If you have the alerts above, check in the SDDC manager if the password is set to expire:

chage -l backup

Using the following command check the logs for what is the cause.

journalctl -u sshd.service -r | grep  backup -m 10

The password could be expired:

Apr 21 14:15:07 sddc-manager-controller.vcf.vxrack.local  sshd[11753]: Accepted password for backup from 172.30.0.24 port 41460  ssh2
Apr 21 14:15:07 sddc-manager-controller.vcf.vxrack.local sshd[11753]: pam_unix(sshd:account): expired password for user backup (password aged) 

The password could also have been changed, which will result in these messages:

Apr 09 11:37:36 sddc-manager-controller.vcf.vxrack.local  sshd[76309]: pam_unix(sshd:auth): authentication failure; logname= uid=0  euid=0 tty=ssh ruser= rhost=127.0.0.1  user=backup
Apr 09 11:37:38 sddc-manager-controller.vcf.vxrack.local sshd[76309]: Failed password for backup from 127.0.0.1 port 42396 ssh2 

VMware makes the following statements in the article:

  • This is a known issue affecting VMware Cloud Foundation. There is currently no resolution.
  • Never manually change the password for the “backup” account or  the “backupuser” account.  Both accounts need to match what is in the SDDC Manager PostgreSQL database
  • For VMware Cloud Foundation 3.0 to 3.7 you won’t be able to rotate the “backup” account password.  The account is not part of the Password Rotation workflow yet.

Resolution/workaround

1. Retrieve the password (hint: it’s VMware123!)

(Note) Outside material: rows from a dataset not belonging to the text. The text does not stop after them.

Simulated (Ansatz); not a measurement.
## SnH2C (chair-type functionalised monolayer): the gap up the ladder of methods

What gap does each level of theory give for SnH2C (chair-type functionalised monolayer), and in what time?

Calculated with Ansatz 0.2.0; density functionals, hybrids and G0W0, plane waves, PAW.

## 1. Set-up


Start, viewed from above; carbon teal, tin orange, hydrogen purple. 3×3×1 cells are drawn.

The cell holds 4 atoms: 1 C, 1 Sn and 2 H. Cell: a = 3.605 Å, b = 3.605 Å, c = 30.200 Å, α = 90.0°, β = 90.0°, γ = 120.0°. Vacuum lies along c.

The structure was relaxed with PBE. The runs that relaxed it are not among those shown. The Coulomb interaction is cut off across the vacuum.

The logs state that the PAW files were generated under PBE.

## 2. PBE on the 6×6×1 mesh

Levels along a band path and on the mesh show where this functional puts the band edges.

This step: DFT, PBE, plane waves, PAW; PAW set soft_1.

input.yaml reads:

  1. Log in to the SDDC Manager as the vcf user and switch to the root user by using the su command.
  2. Run the following command to retrieve the backup-user password:

curl http://localhost/css/credentials | json_pp | grep backup -C 5

Which will give you the following output:

"credentialType" : "FTP",
"modificationTime" : 1555480009830,
"id" : "84f06ff5-976b-49eb-aa65-88baea7f3d45",
"username" : "backup",
"creationTime" : 1555480009830,
"entityId" : "38a3f4d1-5bb8-11e9-8efc-a7ef5fefc939",
"secret" : "VMware123!",
"entityType" : "BACKUP"

2. Change the password

With your super-duper-secret password in hand, change the backup-user to a temporary password, and switch it back using passwd backup. So that means you have to make 2 changes!

3. Clear the login failures

To make sure that the user is able to log in after it possibly got locked out due to failures, use pam_tally2 -u backup -r to clear the failure counter.

4. Issue a new backup from NSX-V manager

Log in to the NSX-V manager and run a new backup:

After a few minutes a new entry should appear in the table below. If it doesn’t, try using the ‘change’ buttons and re-enter the correct details. Enter the password in the ‘passphrase’ field.

5. Fix permanently

The KB article stops at step 4. This means that in 90 days you’ll be facing the same issue again. In order to prevent the backup-user password from expiring, use the following command as the root user on the SDDC manager:

chage -I -1 -m 0 -M 99999 -E -1 backup

This sets the following:

  • Minimum Password Age to 0
  • Maximum Password Age to 99999
  • Password Inactive to -1
  • Account Expiration Date to -1

Verify again with chage -l backup:

The backup-user should be good to go from now on. Hope this helps!